On 08/01/16 15:34, Chris Dollin wrote:
Dear All
(Not sure if this is really an @dev or @users question)
When Fuseki handles a query (or update), is that query
(or update) handled by a single thread or might it
be handled by multiple threads over the lifetime of
the query (or update)?
Single thread per Fuseki request.
What you seem to be replying on is that the update changes are all
handled by a single thread per transaction, which is true, although for
any part that will touch the text index, query and update are both
single-threaded.
From experience, just remember to remove the thread local (as well as
nulling it out) each transaction otherwise there is memory growth. It's
not bad in Fuseki, threads come from a Jetty-managed pool; but the pool
does not seem to guarantee to only reuse a fixed number and that it
isn't deleting and creating new threads esp under load. That makes the
number of ThreadLocals grow.
Andy
[1]
You are using TDB for the triplestore.
I ask because
* we have a TextDocProducer implementation called
TextDocProducerBatch. It (hence) follows the
DatasetChanges interface, tracking adds and
removes and updating a Lucene index.
* The "Batch" part is because it accumulates
quads with the same subject and, when the subject
changes, makes a single Entity for the subject
rather than entities for each quad.
* The accumulating quads are held in a data structure
* It's possible that read queries are running in
parallel with updates. The read queries also
go through the TextDocProducerBatch. To prevent
the read query performing operations on the update
state [1] we're holding the state as a thread-local
variable.
* This is only sound if all the TextDocProducer(Batch)

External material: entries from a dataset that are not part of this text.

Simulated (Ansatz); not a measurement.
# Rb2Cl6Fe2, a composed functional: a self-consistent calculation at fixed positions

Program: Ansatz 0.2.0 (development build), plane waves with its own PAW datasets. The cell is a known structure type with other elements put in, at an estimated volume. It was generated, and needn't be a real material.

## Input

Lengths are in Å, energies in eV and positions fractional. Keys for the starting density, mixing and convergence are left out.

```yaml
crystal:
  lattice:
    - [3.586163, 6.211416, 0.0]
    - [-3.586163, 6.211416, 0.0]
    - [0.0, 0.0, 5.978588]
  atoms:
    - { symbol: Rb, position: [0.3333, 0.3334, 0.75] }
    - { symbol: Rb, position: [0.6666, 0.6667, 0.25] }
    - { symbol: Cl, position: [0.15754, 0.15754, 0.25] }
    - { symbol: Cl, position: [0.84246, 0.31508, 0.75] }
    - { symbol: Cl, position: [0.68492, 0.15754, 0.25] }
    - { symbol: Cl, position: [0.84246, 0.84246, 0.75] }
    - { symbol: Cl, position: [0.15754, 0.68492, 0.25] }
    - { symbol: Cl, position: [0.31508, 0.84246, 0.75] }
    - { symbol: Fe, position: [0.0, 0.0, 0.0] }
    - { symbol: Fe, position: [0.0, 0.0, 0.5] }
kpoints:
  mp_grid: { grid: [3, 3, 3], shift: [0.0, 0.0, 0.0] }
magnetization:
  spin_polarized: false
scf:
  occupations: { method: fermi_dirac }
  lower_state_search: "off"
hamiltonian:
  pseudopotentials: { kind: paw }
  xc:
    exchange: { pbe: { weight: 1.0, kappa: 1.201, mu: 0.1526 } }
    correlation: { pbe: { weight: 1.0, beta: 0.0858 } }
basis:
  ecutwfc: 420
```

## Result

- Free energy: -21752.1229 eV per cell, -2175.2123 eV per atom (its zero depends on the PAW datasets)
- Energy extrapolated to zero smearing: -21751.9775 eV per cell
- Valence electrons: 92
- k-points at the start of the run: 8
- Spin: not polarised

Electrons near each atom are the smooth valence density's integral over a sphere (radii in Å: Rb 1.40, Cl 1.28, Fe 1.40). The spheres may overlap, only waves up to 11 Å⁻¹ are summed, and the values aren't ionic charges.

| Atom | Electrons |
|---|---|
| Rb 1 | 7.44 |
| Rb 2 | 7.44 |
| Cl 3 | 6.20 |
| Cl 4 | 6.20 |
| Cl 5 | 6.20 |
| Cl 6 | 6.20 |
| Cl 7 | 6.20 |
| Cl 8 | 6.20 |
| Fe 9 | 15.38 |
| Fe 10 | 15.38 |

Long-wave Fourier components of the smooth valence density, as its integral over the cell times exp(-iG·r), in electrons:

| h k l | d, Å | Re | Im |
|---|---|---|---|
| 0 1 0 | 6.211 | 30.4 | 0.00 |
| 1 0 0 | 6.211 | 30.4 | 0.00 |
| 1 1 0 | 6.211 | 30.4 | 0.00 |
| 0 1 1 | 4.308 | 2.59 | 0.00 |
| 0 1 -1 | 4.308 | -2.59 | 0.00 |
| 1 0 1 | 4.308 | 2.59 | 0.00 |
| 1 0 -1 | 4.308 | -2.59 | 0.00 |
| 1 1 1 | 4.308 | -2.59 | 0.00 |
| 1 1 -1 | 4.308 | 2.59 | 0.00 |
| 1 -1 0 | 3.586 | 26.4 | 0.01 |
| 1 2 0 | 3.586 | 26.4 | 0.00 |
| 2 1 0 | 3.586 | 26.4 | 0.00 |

operations for a given query (or update) are handled
by a single transaction. Which seems plausible but I
can't point to anything that actually says so.
* So: is it the case?
* An alternative I considered was, given that there can
be at most on concurrent write transaction, to only
do perform the batch-and-update-index operations when
inside a write transaction. However, starting from
a TextDocProducerBatch, which is initialised with just
a TextIndex[Lucene] and a DatasetGraph[Transaction],
there doesn't seem any way to find out what the current
transaction is; you can find out that you are (or are
not) *in* a transaction but not whether it's a read
or write [2].
* Have I missed something?
Chris
[1] An actual problem that happened
[2] Yes, we could have a divergent version of Jena with
patches to access the transaction, but then we end
up using SNAPSHOT versions of Jena and gnashing teeth.